A frosty reception in Antarctica

SYDNEY, Australia – A British pilot forced by bad weather to abandon her attempt to fly around the world over both poles said Friday that an Australian aviator stranded at a research station on the Antarctic coast could use fuel she had stored there.

The offer by Polly Vacher ended a diplomatic spat between Australia and its two closest allies – the United States and New Zealand – who had refused to refuel Jon Johanson’s homemade plane.

Johanson flew over the South Pole last weekend before getting stuck on an ice runway in Antarctica without enough gas to get back to New Zealand.

Australian Foreign Minister Alexander Downer appealed to New Zealand or U.S. authorities to refuel Johanson’s plane, which is stranded at McMurdo-Scott base on the frozen continent’s coast, but they refused.

Johanson got a frosty reception because of a longstanding policy at some Antarctic research stations of refusing to sell fuel to adventurers.
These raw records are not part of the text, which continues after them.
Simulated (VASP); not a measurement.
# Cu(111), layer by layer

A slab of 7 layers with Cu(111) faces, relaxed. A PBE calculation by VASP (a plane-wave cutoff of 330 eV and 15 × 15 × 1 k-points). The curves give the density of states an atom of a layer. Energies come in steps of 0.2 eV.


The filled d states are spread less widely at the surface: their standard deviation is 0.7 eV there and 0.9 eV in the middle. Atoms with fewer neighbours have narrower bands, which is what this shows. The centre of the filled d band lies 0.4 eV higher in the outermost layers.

Lou Sanson, chief of Antarctica New Zealand, a government-funded research outfit, announced Vacher’s offer.

“Polly’s trip was well organized and properly planned,” he said. “It is ironic that she is now assisting a stranded pilot who embarked upon an ill-prepared and secret flight over the South Pole.”

Johanson was expected to fly back to Invercargill on the southern tip of New Zealand some time on Saturday.

Vacher was left stuck on the other side of Antarctica for similar reasons earlier this month.

The intrepid 59-year-old grandmother was forced to turn back a flight heading over the South Pole toward McMurdo-Scott when high winds meant she did not have enough fuel to complete the trip.

She gave up her historic flight because of delays in getting fuel to the British Rothera base.

“This is a positive solution to a difficult situation and hopefully highlights the harshness of operating in the Antarctic environment,” Sanson said.

Australian Foreign Minister Alexander Downer, who knows Johanson personally, had tried to persuade U.S. and New Zealand authorities to waive the rule this time, but they refused.

The U.S. National Science Foundation and Antarctica New Zealand, both government-funded scientific research programs, do not “supply or stock fuel for private individuals,” the U.S. agency said in a statement e-mailed Thursday to The Associated Press.

Australia is one of Washington’s staunchest allies – sending troops to fight alongside U.S. soldiers in Afghanistan and Iraq – and has a long and close relationship with neighboring New Zealand.

But those friendships did not extend to selling Johanson the 105 gallons of fuel he needed to fly back to New Zealand.

Instead, the U.S. National Science Foundation said he could fly out – as a passenger on board a scheduled supply flight – and have his plane carried to New Zealand on a freight ship.

Johanson left Invercargill on Sunday and flew his homemade RV-4 airplane 3,680 miles in 26 1/2hours to cross the pole.

He was forced to land at the U.S.-New Zealand McMurdo-Scott base in Antarctica after high winds foiled his plans to fly on to Argentina.

Antarctica New Zealand spokeswoman Shelly Peebles said the organization doubted Johanson ever intended to fly to Argentina, and had always planned to land at Scott Base.

“He abdicated complete personal responsibility for any kind of contingency plan or consideration of how he was going to get back with limited fuel,” Peebles said.

Johanson denied that and said his carefully planned trip was derailed by bad weather.

“Any suggestion that this was a flight on a whim is far from accurate,” he said.

With one of the most harsh and inhospitable climates on earth – winter temperatures can plummet to lower than minus-112 degrees – Antarctica has long been a magnet for adventurers.

But it is also the realm of hundreds of scientists from around the world who brave the conditions in isolated communities, probing its ice for frozen clues to mankind’s past and staring into the pollution-free skies with telescopes.